At the beginning of last week, I made a brief trip over to the North of Ireland for another round of leadership meetings for the newly expanded Passionist Province of St Patrick (Ireland and Britain). It was a full day meeting on Monday and, being unable to find suitable flights, I had decided to travel by ferry on Sunday night, then return by ferry on Monday night. I would have liked to stay over, and have a more relaxed journey but, as we were celebrating Confirmations here in St Mungo’s on the Tuesday night, I had thought it would be wiser to get back the night before. I also prefer, when possible, to do my driving in daylight, but that wasn’t to be. The drive to Cairnryan on the Sunday was uneventful. However, as I was enjoying a cup of tea in the terminal building, after checking in for the 19.30 sailing, I noticed an item coming up on the television screen announcing the imminent arrival of Storm Debi, with a prediction of winds up to 90mph. Where did Storm Debi come from? I hadn’t heard of that one before. It seems that every other day there’s a new storm on the horizon. I wondered if my crossing would be affected, as it was already going to be late enough when I would arrive at our Retreat Centre in County Down. It had been less than two weeks since the nearby town of Downpatrick had been under 4 feet of water in a previous storm, causing untold damage to many homes and businesses, so my concerns were real. As it turned out, the ferry left on time, The captain warned of some turbulent waters but assured us that the ships stabilizers would be operative, and that we should just take care if moving around the boat. I found myself a nice seat and stayed there, reading my book, for most of the journey. The ferry arrived in Belfast on time and I was driving up the avenue of Tobar Mhuire (Mary’s Well) at around 10.30pm, which was great. There was a very welcoming log fire burning in the sitting room, so I spent a short time with the brethren, enjoying a nightcap and a chat, before heading to bed, in readiness for the next day’s serious business.

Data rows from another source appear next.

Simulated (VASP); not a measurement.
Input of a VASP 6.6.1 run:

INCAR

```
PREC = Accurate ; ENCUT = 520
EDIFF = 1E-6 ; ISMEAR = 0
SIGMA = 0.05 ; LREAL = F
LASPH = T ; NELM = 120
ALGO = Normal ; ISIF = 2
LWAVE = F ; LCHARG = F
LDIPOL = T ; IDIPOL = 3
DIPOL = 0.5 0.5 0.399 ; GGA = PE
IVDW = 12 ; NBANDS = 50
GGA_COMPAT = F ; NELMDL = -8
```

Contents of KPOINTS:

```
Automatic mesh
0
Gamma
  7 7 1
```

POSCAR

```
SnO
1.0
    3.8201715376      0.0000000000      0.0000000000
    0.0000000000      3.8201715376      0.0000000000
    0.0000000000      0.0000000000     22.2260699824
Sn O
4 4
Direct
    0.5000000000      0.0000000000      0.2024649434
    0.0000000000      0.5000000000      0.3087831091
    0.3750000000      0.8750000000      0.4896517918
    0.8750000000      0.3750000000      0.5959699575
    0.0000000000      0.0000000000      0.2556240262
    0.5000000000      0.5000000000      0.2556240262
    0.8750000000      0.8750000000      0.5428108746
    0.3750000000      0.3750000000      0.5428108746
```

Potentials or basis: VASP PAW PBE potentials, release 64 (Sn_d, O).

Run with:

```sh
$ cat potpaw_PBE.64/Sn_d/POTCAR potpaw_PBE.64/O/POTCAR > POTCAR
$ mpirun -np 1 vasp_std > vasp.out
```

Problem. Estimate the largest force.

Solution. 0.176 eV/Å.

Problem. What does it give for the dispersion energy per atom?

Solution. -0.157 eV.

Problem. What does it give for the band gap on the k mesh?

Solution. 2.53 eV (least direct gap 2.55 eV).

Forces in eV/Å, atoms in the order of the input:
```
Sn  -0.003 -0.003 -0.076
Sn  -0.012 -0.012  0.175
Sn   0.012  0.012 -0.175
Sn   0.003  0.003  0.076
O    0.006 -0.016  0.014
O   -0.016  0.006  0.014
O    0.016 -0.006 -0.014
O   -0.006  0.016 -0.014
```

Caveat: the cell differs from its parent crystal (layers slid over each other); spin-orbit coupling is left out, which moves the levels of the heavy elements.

Our meetings, I imagine, had a similar agenda to the meetings of most religious orders and dioceses at this time. How do we manage our diminishment? What choices need to be made? How do we move forward hopefully and creatively? How do we do this in a Synodal Way, in collaboration with those who share in our charism, both lay and religious? What is the Holy Spirit saying to us? Where is the Holy Spirit leading us? What do we need to do to respond? It was a good day overall. Gradually, the Passionists of Ireland and Scotland, and the Passionists of England and Wales, are coming to know and trust each other more and more, meaning that our conversations are more real and honest, and this was very much reflected in this gathering. At 5.00pm the meeting finished, and I got on the road immediately to Belfast for the 19.30 return ferry. Storm Debi was still lurking, but to no great effect as far as my journey was concerned. On arrival at Cairnryan, I made great progress home, thinking I would make it before midnight, but then, just 3 miles from the Glasgow City Centre, I was dazzled by a multitude of traffic cones and road closures for late night works. I just couldn’t find a route home. I ended up on the south side of the city and came through the Clyde Tunnel, onto the Clydeside Expressway, only to be faced with more traffic cones and road closures. I headed north and somehow ended up on Sauchiehall Street. I couldn’t believe how busy it was in the wee hours of Tuesday morning, which it now as, being after midnight. Eventually, I made it back to Bishopbriggs. I, almost obsessively, have to unpack after every journey before going to bed but, on this occasion, I was far too tired. I just crawled under the sheets and fell fast asleep, seeing storms and traffic cones in my dreams – or was it my nightmares? Tuesday was mostly about getting ready for the Confirmations which, despite the usual chaos in the hour or so leading up to the celebration, went very smoothly, thanks to the calm guidance of Archbishop Nolan, and to the grace and power of the Holy Spirit.
As ever, protect yourself, your loved ones and others, and protect Christ in your lives.